By Marcia Moore
The Daily Item
SELINSGROVE — The Monroe Township supervisors Tuesday night granted Texas Roadhouse Holdings’ request for a liquor license to sell alcohol at its proposed eatery, but the decision was not unanimous.
Supervisor Dean Davis questioned the need for the national chain, which is popular with families, to obtain a liquor license for its proposed restaurant at the site of the vacant Ruby Tuesday restaurant on the Strip.
“Why does a family restaurant have to sell alcohol?” Davis asked.
Attorney Mark Kozar said the Louisville, Ky.-based steakhouse, which operates 392 restaurants in 47 states, is competing with numerous restaurants that also sell alcohol. He said alcohol sales represented 11 percent of total sales for Texas Roadhouse in 2012.
“Alcohol is served as a complement to the food, not an attraction,” Kozar said.
The company received approval to apply to the Pennsylvania Liquor Control Board for a license by a 2-1 vote, with Chairman Timothy Wolfe and Supervisor Steve Paige in favor.
Later, all three supervisors backed the township planning commission’s approval with conditions of the company’s request for preliminary final approval of plans to build a new 7,163-square-foot restaurant with 281 seats. About 25 full-time people would be employed at the restaurant when it opens.
Texas Roadhouse developers have 90 days to meet the conditions, which include obtaining approval from the Hummels Wharf Fire Company and providing a guaranteed completion date.

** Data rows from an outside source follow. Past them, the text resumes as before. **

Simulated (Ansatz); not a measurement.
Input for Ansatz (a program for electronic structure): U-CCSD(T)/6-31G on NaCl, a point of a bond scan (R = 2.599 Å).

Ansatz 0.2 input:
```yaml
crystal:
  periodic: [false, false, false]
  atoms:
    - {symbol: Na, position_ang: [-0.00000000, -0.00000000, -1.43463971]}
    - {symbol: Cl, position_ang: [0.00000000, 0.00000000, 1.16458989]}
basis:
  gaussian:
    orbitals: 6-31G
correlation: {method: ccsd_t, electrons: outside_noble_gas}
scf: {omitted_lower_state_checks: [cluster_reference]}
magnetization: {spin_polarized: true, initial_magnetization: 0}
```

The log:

The supervisors also heard from George Albert Jr., president of G&Albert Consultants, of Pittston, about plans for a 4,500-square-foot Turkey Hill convenience store and gas station at the former site of the Golden Corral Restaurant at Routes 11-15 and Park Road.
Albert said the plan is to begin construction on the 1.36-acre lot in August.
A conditional use hearing on the plans will be held at the next public board hearing on April 23.
Another public hearing will be held the same night on a zoning ordinance amendment allowing retail as a conditional use in the village zone. An amendment would clear the way for Williamsport businessman Greg Cendoma to open the drive-through convenience store at 1680 N. Old Trail.
Cendoma operates two similar stores in Williamsport and Hughesville.
Davis voted against the zoning amendment because residents living in the area rejected a similar request about a decade ago.
“We’ve turned other people down,” he said, referring to other small-business proposals in the village.
Davis said he was remiss in failing to speak to the 36 residents who recently signed a petition in support of Cendoma’s proposed business, but felt it wouldn’t be fair to support an amendment before addressing the zoning issue in full.